Canon Andrew White ordered home with $57m bounty on his head

Archbishop Cranmer
http://archbishopcranmer.com/
November 26, 2014

"It's the end for Iraqi Christians," writes Josh Glancy in The Sunday Times, as he recounts the appalling horrors, heartbreaks and sheer despair of Iraq's Christians, many thousands of whom are homeless, destitute and traumatised, and many hundreds of whom have had their hands held and tears wiped away by Canon Andrew White, the acclaimed 'Vicar of Baghdad', who, sadly, ministers in Baghdad no longer.

He has been ordered home by the Archbishop of Canterbury. When there's a $57m (£36m) bounty on your head (quite literally), it becomes a little too dangerous to expound the scriptures every Sunday if the demonic hordes know exactly which pulpit you'll be preaching from, at what time, and approximately for how long. With assets of £5.2bn, a few million quid wouldn't be much missed from church coffers. But the Government intends to shed light on the grey areas and close all insurance loopholes relating to the payment of ransoms, in order to cut a primary source of terrorist funding. So the Vicar of Baghdad is back in England, at least for the moment, for Health & Safety reasons.

He has no fear of ISIS personally, and has said so many times. He knows that at an appointed time he will go to be with the Lord in eternity, and that the jihadis can destroy nothing but his body, which is already ravaged and weary with Multiple Sclerosis. His witness throughout his own suffering has been manifest; his courage consistent; his sacrifice of love profound. His love of Jesus radiates like laser of light in a world of darkness and shadows. "I've been shot at and bombed and they've tried to blow me up," he says. "People say, 'Aren't you afraid where you are?' Never, not one day; I love it. I feel really sad that I'm not there now."

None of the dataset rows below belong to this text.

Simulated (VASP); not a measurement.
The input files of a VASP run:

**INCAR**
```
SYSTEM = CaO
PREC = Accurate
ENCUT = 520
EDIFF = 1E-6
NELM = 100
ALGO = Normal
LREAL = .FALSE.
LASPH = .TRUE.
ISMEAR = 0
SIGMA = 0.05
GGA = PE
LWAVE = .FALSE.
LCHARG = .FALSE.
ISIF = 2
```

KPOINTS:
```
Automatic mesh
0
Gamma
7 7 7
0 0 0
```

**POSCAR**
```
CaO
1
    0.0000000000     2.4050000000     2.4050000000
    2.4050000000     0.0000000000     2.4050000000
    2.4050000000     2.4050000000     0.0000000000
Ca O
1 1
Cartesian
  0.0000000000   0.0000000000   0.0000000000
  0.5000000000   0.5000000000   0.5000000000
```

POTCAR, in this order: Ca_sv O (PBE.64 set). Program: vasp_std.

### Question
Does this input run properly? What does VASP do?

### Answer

To leave the land to which God has called you to do His work must be bruising. To give up the mission He had you build is bewildering. To abandon the people you love -- those with whom you eat, sleep, laugh and weep -- must be a cause of deep pain, loss and distress. But the order came from his old friend, now boss, Justin Welby, and Canon White obeyed. "Did he agree with the decision?" Glancy asks:

He hesitates. "It was the right decision. Did I like it? No." White clearly needed some persuading. In the end it was not the danger to himself that convinced him to go, but the danger he was posing to the people around him.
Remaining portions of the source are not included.